THE HYPOTHESIS OF CREATION BY LAW.
In all ages of the world, where men have been enlightened enough to reason upon the causes of phenomena, a mysterious and a mighty power has been imputed to the laws of nature. A large portion of the most enlightened men have felt as if those laws not only explain, but possess an inherent potency to continue, the ordinary operations of nature. Most men of this description, however, have thought that to originate nature must have demanded the special exercise of an infinite and all-wise Being. But a few, in every age, have endeavored to exalt law into a Creator, as well as Controller, of the world. The hypothesis has assumed a great variety of forms, and until recently few have attempted to draw it out in all its details, and apply it to all nature. Among the ancient philosophers it was based on the eternity of matter, and made the foundation of a system of rank atheism. Starting with the position, as an axiom, that nothing produces nothing,--in other words, that creation out of nothing is impossible,--Democritus maintained that all existence was the result of two necessary and self-existent principles, viz., space, infinite in extent, and atoms, infinite in number. The latter have been eternally in motion, in directions varying from right lines; and their necessary collisions have produced the various forms of organic and inorganic nature. To produce animals and plants, it was only necessary that the atoms should be suitably arranged. The only animating principle was the rapid agitation of atoms.

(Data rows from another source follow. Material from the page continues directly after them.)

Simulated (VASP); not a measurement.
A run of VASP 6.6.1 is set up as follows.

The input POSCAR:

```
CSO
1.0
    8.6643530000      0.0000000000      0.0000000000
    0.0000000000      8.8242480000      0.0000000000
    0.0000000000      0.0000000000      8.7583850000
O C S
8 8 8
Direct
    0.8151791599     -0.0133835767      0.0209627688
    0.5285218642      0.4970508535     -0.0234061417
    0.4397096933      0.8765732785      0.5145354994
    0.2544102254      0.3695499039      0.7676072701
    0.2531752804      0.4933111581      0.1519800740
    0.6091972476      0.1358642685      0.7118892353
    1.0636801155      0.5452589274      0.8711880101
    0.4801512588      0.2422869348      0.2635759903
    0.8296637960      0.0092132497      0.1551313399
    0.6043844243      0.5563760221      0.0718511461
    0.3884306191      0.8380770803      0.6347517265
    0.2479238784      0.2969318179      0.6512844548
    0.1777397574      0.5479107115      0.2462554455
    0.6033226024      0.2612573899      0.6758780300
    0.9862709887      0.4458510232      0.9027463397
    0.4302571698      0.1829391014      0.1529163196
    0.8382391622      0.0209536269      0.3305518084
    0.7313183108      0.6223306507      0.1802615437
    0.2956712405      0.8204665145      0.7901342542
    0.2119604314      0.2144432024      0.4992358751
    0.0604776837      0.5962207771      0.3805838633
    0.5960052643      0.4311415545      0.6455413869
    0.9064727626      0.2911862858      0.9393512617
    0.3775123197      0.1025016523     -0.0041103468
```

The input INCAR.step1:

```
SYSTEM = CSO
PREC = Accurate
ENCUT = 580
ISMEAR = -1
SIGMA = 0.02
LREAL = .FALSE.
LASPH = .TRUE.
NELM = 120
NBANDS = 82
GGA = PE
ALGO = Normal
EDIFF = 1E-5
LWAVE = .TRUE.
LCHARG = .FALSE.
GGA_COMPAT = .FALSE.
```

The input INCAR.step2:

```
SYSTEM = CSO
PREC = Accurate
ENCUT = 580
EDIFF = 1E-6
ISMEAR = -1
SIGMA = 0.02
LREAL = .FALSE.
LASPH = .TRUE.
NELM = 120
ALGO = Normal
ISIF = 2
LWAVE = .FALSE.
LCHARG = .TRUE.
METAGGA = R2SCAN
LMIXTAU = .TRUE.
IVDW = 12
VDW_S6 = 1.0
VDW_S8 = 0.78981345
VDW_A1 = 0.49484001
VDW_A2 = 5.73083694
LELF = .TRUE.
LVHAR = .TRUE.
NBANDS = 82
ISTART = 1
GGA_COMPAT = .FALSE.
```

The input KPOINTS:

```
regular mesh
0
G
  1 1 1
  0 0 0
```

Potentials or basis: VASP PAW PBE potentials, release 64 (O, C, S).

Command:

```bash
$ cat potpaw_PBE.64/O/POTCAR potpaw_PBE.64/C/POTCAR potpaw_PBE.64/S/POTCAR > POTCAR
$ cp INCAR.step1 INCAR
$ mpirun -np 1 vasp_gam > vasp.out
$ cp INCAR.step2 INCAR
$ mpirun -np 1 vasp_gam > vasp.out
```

In modern times, very few philosophers have ventured to solve the whole problem of the universe by any self-acting, self-producing power in nature. La Place limited himself to the mode in which the great bodies of the universe were produced by the vertical movements of nebulous matter; although his object, equally with that of Democritus and Epicurus, was to dispense with an intelligent, personal Deity. Lamarck, Geoffrey St. Hilaire, and Bory St. Vincent, assuming the existence of matter and its laws, have endeavored to show, by the inherent vitality of some parts of matter, how the first or lowest classes of animals and plants may have been produced; and how, from these, by the theory of development and the force of circumstances, all the higher families, with their instincts and intellects, may have been evolved. A still more recent, but anonymous, writer has had the boldness to unite these nebular hypotheses, with those of spontaneous generation and transmutation, into a single system, and to attempt to clothe it with the garb of philosophy; nay, to do this in consistency, not only with Theism, but with a belief in revelation. This theory is what I denominate the _hypothesis of creation by law_. And judging from its wide reception, we should be led to infer that it had strong probabilities in its favor. It should, therefore, at least receive a careful and candid examination. For though many of its statements and conclusions are absurd, and some of them are highly ridiculous, the hypothesis, at least in some of its parts, falls in with certain loose notions that have got possession of the public mind, and which nothing but cogent reasoning can eradicate.
Before entering upon such an examination, however, it seems necessary to go somewhat more into detail in illustration of the nature of this hypothesis. It may conveniently be described under the heads of _cosmogony_, which attempts to account for the origin of the world; _zoogony_, which explains the origin of animals; and _zoonomy_, which describes the laws of animal life.[17]
The cosmogony of this theory is embraced in what is denominated the nebular hypothesis, propounded by the eminent mathematician La Place. He supposes that, originally, the whole solar system constituted only one vast mass of nebulous matter, being expanded into the thinnest vapor and gas by heat, and more than filling the space at present occupied by the planets. This vapor, he still further supposes, had a revolution from west to east on an axis. As the heat diminished by radiation, the nebulous matter must condense, and consequently the velocity of rotation must increase, and an exterior zone of vapor might be detached; since the central attraction might not be able to overcome the increased centrifugal force. This ring of vapor might sometimes retain its original form, as in the case of Saturn's ring; but the tendency would be, in general, to divide into several masses, which, by coalescing again, would form a single mass, having a revolution about the sun, and on its axis. This would constitute a planet in a state of vapor; and by the detachment of successive rings might all the planets be produced. As they went on contracting, by the same law, satellites might be formed to each; and the ultimate result would be solid planets and satellites, revolving around the sun in nearly the same plane, and in the same direction, and also on their axes.
Although this hypothesis has been regarded with favor by many philosophers, who were Theists, and even Christians, yet the object of La Place in proposing it was to sustain atheism. Sir Isaac Newton had expressed the conviction that "the admirable arrangement of the solar system cannot but be the work of an intelligent and most powerful Being." La Place declared that, in this statement, Newton "had deviated from the method of true philosophy," and brought forward these views to sustain his declaration. Whether they do sustain it, will be considered in another place. But since it is one of those modes in which men have attempted to account for the universe without a Deity, it is a proper subject of examination in this lecture, in which we are inquiring whether law alone will account for the creation and sustentation of the universe.